Saturday, October 26, 2013

A weighty issue .....

I was 10 pounds, 15 ounces at birth.  I was a BIG baby, and while I wasn't ever obese as a child, I definitely wasn't thin.  In fact, my clothes came from the "chubby girls" section of the store.
 
"As happy as one whose extra young pounds have been delightfully
transformed by the designing magic of Chubbettes"
 
Once, when I was 9-ish, my neighbor J (who, rah-rah-siss-boom-bah!, would later become a cheerleader) was sitting next to me on my bed and remarked that I had "fat thighs."  I don't remember any of our other conversations, but that comment is seared into my memory.  Ahhhh, the things that make an impression.
 
My grandmother didn't exactly obsess about my weight (to me), but she would make comments along the lines of "When she cares, she'll lose weight."  And yet, meals were not low-fat, and she didn't try to make me diet.  She did encourage me to go outside and move around, but I had very few friends and, therefore, not many options for non-solitary play. 

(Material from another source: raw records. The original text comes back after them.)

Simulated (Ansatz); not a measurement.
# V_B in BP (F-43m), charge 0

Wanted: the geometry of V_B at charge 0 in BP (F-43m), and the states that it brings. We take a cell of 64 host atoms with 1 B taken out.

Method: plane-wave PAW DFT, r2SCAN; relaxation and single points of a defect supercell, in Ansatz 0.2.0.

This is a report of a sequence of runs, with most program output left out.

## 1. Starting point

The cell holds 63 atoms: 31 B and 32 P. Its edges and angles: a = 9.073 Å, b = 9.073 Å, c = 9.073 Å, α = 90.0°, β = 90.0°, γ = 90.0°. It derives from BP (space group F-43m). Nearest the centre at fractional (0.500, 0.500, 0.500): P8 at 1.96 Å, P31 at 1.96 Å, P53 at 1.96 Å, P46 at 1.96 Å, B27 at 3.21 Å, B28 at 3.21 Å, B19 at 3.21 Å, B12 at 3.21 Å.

[While tangentially discussing fitness, I'll toss out the fact that all girls were required to wear blue gym suits like these for gym class.  Ugh.]
 
And almost every Sunday after church, the three of us would go to MCL Cafeteria, which had what seemed like a endless supply of delicious food, and I always had plenty of starchy foods and rolls and dessert on my tray. 
 
This was also the era of the "Clean Plate Club" -- we were told to eat everything on our plates because "children are starving in Africa."  I still don't quite understand the connection, but I ALWAYS cleaned my plate.

Looking at pictures of myself from that time, I don't think I looked terribly heavy, but I certainly felt -- and was made to feel -- that way.

"Does this mish-mash of patterns make me look fat?"
Dated 1970, but taken much earlier -- 1966-ish.
My lack of style is notable, but so is the skirt -- watch for it to be referenced in a future post.
 

Unfortunately, I was an emotional eater even then. 



Even though I didn't like what it did to me, food was comfort ... food was love.